The rationale behind this blog was to have a space to air my thoughts, which had taken on a darkness as I progressed through a dark night of the soul. In favor of keeping a facade I neglected posting some of the darker inspirations, which I suppose defeated the purpose. Shojai presented wonderful information on using traditional Taoist techniques in modernity to live a balanced lifestyle. One of the elements that I needed the most work on was this blog, and what I was using it for, other than forum for my reading lists.
He presents Art of Stopping Time as a Gong, or a practice to be continued on. It’s 100 individual activities to be done, one day at a time, in an effort to becoming more inhabited in your body and in your environment, and if you don’t like it, give you the impetus to change it. Much of my personal development has also been focused on this.

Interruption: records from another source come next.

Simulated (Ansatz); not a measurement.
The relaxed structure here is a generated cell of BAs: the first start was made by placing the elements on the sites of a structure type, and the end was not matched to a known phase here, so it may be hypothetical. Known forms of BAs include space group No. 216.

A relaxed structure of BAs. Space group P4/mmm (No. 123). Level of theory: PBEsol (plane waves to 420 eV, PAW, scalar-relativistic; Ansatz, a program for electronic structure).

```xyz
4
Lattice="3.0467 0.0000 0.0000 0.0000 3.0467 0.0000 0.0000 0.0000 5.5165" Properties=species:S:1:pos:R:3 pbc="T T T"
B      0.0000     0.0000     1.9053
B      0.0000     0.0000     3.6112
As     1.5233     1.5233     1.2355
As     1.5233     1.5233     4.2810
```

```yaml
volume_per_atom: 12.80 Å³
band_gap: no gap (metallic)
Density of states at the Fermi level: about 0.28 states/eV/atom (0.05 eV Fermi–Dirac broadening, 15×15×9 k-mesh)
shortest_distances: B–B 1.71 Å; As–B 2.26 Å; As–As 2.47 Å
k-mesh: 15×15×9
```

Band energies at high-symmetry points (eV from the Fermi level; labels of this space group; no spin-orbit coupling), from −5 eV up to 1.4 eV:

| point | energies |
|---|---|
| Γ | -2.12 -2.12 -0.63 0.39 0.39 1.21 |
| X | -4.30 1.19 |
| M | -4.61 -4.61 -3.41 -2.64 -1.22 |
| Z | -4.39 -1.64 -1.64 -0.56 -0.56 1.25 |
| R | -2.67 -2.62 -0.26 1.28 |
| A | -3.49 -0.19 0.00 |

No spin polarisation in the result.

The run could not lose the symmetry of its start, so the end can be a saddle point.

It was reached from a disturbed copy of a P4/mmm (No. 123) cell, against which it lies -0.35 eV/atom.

Book purchases started being rather light. I’ve known for some time that I needed to focus on paying down debt, and I’ll further discuss that in later posts. This month I picked up Urban Monk after hearing Shojai’s interview on Bulletproof Radio. Also I was somehow led to the essays of Sontag, and I decided to give it a whirl. This is the Library of America publication, and I have a few of these for other authors as well (Kerouac’s poems, Lincoln’s speeches, etc.).
The unfinished books of the month will likely carry over to next month, or at least I’ll think about reopening them. I hadn’t gotten very far into any of those.